- Prioritize our partner/relationship/marriage over everything:
• Doing so will create a secure foundation and roof over the head of your kids. You are 1.0 priority, your kids are 1.1.
• I believe you can make your partner your top priority without harming your career. I know you will actually work better and smarter when you are happy at home.
- Be kind:
• To myself (this includes how you speak to yourself, treat yourself, and respond to your multi-faceted self and your feelings, needs, and wants).
• To my partner (with my words, tone of voice, actions, and behaviors).
- Improve our sex life:
• I will initiate sex in addition to responding when my partner initiates sex.
• I will go outside my comfort zone with my trusted partner who loves me and respects my boundaries.
• I will try a variety of sex toys.
• I will talk about sex with my partner, even if it’s embarrassing, nerve-racking, uncomfortable, or previously taboo.
• I will have sex without waiting for my libido (your mind is your most important sex tool). I won’t have sex out of duty to my partner. I will have sex because it’s good for me physically, emotionally, mentally and spiritually. Plus, orgasms are fantastic. (If your sex life isn’t what you want/need it to be, get better at it; seek out resources.)
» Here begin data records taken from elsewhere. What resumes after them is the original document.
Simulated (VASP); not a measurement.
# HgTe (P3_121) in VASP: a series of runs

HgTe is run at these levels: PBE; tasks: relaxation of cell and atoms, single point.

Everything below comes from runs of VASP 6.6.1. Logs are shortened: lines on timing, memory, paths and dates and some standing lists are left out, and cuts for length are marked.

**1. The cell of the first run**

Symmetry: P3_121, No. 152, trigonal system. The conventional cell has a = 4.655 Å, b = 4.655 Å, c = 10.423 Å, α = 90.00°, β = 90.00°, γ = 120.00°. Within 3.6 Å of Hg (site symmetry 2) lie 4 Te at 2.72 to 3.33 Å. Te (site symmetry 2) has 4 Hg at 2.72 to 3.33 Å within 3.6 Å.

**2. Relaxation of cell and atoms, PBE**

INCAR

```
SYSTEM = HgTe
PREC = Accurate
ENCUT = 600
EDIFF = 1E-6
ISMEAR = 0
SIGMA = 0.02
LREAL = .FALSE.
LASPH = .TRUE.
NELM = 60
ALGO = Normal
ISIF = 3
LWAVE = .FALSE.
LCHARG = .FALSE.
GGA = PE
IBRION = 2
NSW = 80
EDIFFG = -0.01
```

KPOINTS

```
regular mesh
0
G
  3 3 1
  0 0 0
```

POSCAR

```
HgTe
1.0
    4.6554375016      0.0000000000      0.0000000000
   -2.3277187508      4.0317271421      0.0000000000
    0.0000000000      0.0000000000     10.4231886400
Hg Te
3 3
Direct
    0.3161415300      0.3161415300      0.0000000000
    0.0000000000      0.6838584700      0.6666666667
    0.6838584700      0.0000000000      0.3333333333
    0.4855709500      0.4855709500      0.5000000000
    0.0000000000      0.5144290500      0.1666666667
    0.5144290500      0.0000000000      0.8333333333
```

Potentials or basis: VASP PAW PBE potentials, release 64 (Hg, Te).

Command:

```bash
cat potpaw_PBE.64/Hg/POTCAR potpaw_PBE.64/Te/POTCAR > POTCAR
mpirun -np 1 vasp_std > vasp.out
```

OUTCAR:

• We will talk about the hard stuff: sex, money, and power-and maybe the toughest, my feelings.
• Everyday. Often.
• We will make it normal to talk to each other.
• No more sweeping things under the rug.
- Have fun:
• We will do the things that we used to do when we were dating.
• We will take turns planning a fun activity. Take pressure off yourself by not worrying if your partner will like the date. Make it something you enjoy, and next week, s/he’ll make sure it’s fun for her/him.
• Play. Let go of being serious at least part of the time.
- Make plans:
• For your future.
• For your retirement (most people spend more time planning vacations than they do planning retirement).
• To work on your relationship daily, weekly, monthly, annually, into forever.
• To help others.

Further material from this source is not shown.